Hudds professor to chair IMechE Railway Division

Professor Simon Iwnicki Hands-on professor - Professor Simon Iwnicki, the new chair of the Institution of Mechanical Engineering's Railway Division

Wed, 23 Apr 2014 11:24:00 BST

Professor Simon Iwnicki’s theme for his tenure will be to address the skills shortage in railway engineering

Professor Simon Iwnicki THE University of Huddersfield’s Professor Simon Iwnicki (pictured) is to chair the Railway Division of the world’s most eminent engineering organisation and his mission will be to close a serious skills gap faced by the profession.

Professor Iwnicki heads the expanding Institute of Railway Research (IRR), based at the University, which will soon be the home for the £20 million Centre for Innovation in Rail.  It has a multi-national team of researchers who take part in major projects worldwide.  They are ensuring the future for a mode of transport pioneered in Britain during the 1800s, a period which saw the launch of the Institution of Mechanical Engineers (IMechE).  Its first president was rail pioneer George Stephenson.

The IMechE has a long-established Railway Division and in June, Professor Iwnicki – currently deputy chairman – begins his year of office as its chairman.

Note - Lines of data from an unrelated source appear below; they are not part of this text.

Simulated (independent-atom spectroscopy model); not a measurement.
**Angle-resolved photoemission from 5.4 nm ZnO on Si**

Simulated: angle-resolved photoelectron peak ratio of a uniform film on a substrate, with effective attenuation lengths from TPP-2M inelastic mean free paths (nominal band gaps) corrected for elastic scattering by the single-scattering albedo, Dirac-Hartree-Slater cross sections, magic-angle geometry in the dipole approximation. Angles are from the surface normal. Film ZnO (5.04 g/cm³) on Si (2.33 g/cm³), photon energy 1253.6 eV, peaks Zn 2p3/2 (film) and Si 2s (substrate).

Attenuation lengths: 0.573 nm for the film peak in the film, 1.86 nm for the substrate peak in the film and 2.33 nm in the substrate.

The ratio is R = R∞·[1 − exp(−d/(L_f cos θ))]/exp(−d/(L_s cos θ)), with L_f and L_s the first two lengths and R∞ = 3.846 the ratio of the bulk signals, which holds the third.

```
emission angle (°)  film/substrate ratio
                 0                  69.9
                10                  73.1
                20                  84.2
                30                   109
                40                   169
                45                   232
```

“My theme for the year will be education of the next generation of engineers,” he said.  “This issue is becoming really important to engineering, especially railway engineering.  There is a tremendous skills shortage and we at the IMechE need to try to address that.”

Railway Challenge

One important innovation – in which Professor Iwnicki has played a central part – is the IMechE’s Railway Challenge, in which teams of students design and build a small-scale locomotive, addressing specific technical problems.  In 2013, the University of Huddersfield itself won the contest, with its energy-efficient loco, coming up against other universities at Stapleford Miniature Railway in Leicestershire.  The challenge takes place again this year, with new teams joining in.

“This year the challenge is make a locomotive that is as quiet as possible and ours is actually rather noisy!  So the students are working on a silencer to get the noise down as low as possible,” said Professor Iwnicki, who expects the competition to be especially tough.  A team of 16 Huddersfield students – mainly in the final years of their degrees in electrical and mechanical engineering – will enter the Railway Challenge, which takes place in June.

Also in July, the University of Huddersfield is to host a residential course that will introduce year 11-12 school pupils to new rail technologies.  The event is organised in tandem with the Smallpeice Trust, an educational charity that runs science, technology, engineering and maths activities and engineering courses and it will include a team competition to design and build railway vehicles and to see which performs best on the test track that has been laid at the University.

There is also to be a new MSc course in rail engineering at the University of Huddersfield, and the railway industry has provided £40,000 of funding to produce an educational video that will focus on the careers of six young people working in railway engineering.

The film will be shown at all 39 universities who are now members of Rail Research UK Association (RRUKA), a growing organisation of which Professor Iwnicki is Academic Co-Chair.